In a cyberpunk future San Francisco, you are a down on their luck journalist who ends up getting recruited by the world's first sentient robot to help find its creator, your friend, after he is abducted. You run back and forth around a variety of locations, doing the bidding of the ROM Turing, and doing favors for other people so that they'll help Turing out.
The game is stylish and polished, with a pixel art style, nice music and effects, and decent writing. The VN elements feel somewhat limited, as the game appears to take more from the point and click adventure genre, where you are interacting with items in the environment to find the right solution to some problems. Those problems are easy and straight forward. The most difficult part of the game was figuring out what drink some characters wanted, and this was mostly because you have to scroll through what feels like 100 drinks to identify the one the NPC wants from the hint they give you. Other than that, almost all of the solutions were obvious, as you there isn't much to interact with besides the solution.
It's hard to say if there's much player choice here. What options there are seem to be limited to how nicely you behave towards the various NPCs. For example, you can reassure and show interest in Turing or you can call him annoying and express frustration at how he tends to go on and on in conversation. Nice/neutral/mean options are not particularly exciting. Your conversations with other NPCs go basically the same way. While there are occasionally options that break out of the simplistic mold of nice/not nice, they feel few and far between, and in the final chapter it's relatively clear that the ending is largely just checking to see how nice you were.
On top of a minimal dialog choice system that is largely there to feed you the story, and some simple point and click adventure type puzzles, there are a few brief minigames, particularly at the final chapter, as you reach the climax and execute your plan. These are generally simplistic, although the final mini game took me a couple of turns to realize exactly what the game was asking of me.
My biggest gripe with Read Only Memories is that the MC is sort of along for the ride. Aside from being able to make comments about how enthusiastic they are about the role they've been given in the story, they're really just following Turing around, helping him achieve his own goals. If you want a good end it seems like the best thing to do is just let the little robot take the lead. I didn't mind so much because Turing was a cute little character, much in the mold of other naive baby androids who are interfacing with the real world for the first time. The supporting cast are all interesting enough. They feel like archetypes at times, and there are situations where you are given no choice but to play into their demands. The twists and turns of the game, what few there are, are largely predictable because each character is so familiar as an archetype, but even if they are shallow they are not poorly done, and while the story is on rails the ride is a fun one.

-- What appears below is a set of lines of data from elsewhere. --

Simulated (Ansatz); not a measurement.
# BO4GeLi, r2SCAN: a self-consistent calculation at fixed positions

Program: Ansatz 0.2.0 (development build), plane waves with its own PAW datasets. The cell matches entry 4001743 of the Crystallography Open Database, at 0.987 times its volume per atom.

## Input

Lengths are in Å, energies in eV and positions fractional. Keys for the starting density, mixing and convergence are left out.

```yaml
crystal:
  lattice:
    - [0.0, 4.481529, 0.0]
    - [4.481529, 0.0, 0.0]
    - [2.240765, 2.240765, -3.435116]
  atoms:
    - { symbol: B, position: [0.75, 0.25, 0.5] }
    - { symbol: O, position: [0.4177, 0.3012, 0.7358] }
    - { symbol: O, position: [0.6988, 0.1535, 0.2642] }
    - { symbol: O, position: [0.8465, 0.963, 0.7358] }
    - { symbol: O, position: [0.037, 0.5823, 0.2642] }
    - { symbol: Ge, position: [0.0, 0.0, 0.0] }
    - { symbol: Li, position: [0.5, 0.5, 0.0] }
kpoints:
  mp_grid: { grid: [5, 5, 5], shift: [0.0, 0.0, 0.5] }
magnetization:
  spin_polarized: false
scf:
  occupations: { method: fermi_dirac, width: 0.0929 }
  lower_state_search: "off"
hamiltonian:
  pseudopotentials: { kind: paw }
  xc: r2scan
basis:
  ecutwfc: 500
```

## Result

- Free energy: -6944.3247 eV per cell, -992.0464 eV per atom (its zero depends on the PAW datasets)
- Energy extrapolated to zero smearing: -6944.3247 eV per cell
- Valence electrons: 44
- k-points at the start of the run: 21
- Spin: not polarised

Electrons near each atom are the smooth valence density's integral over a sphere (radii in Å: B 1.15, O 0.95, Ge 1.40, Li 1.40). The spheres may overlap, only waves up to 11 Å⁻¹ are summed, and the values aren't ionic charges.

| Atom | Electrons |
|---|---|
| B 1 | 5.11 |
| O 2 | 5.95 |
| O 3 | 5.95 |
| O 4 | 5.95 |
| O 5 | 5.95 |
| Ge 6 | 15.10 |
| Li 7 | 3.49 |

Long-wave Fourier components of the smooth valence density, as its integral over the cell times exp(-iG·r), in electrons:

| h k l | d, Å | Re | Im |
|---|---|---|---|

I enjoyed my time with this game but feel that it was largely intended to be something where you poke around, interact with the scenery to get a sense of place and worldbuilding, which is solid and feels both clearly cyberpunk with a few fresh takes here and there. The story services this well enough, and with the good art and soundtrack, this is a well made, if not particularly deep, little project. I'd recommend the game without too much hesitation.